Clearly this is a serious issue, and it demonstrates a serious limitation of the static models' sole focus on aggregate measures whilst failing to account for the changing composition of national income that results from monetary expansion.
We can deduce from the preceding sections that it is only in the very loose sense proposed by the static models that the neutrality of money can be said to exist. Even then, empirical evidence has convincingly shown that there is no neutrality of money in the short-run, and that the neo-classical economists have failed to demonstrate any adherence to the rational expectations theory to which they align.
Money is not neutral in its effects on real people, not in the short-run, and not even in the long-run once we go beyond static analysis and look at the more comprehensive dynamic models.
Nevertheless, the question that remains relates to optimal policy choices.
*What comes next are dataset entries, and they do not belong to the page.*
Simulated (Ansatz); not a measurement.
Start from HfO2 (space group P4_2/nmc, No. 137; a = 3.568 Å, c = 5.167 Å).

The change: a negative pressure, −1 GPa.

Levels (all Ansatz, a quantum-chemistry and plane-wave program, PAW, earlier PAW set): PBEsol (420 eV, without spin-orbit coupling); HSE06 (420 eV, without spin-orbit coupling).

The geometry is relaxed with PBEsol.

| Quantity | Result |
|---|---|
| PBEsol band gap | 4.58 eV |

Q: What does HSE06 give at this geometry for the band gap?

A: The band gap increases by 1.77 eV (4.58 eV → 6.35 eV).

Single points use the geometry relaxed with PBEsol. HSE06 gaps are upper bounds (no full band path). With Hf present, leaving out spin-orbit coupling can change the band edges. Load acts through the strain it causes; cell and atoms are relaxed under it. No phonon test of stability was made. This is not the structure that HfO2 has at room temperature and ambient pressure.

If an active monetary policy boost/contraction can help to smooth out the boom-bust business cycle then the benefits of using it should outweigh the costs. Unfortunately, the evidence of the monetary authorities' success in this area is overwhelmingly absent. The current state of the national debt and the mounting budget deficit is testimony to that.
The weight of evidence suggests that active monetary policy has actually had a destabilizing effect on economic output, and when the re-distributive effects of the resulting inflation due to the non-neutrality of money are added to this destabilization, the costs borne by our society, particularly the poorest members of it, have been severe to say the least.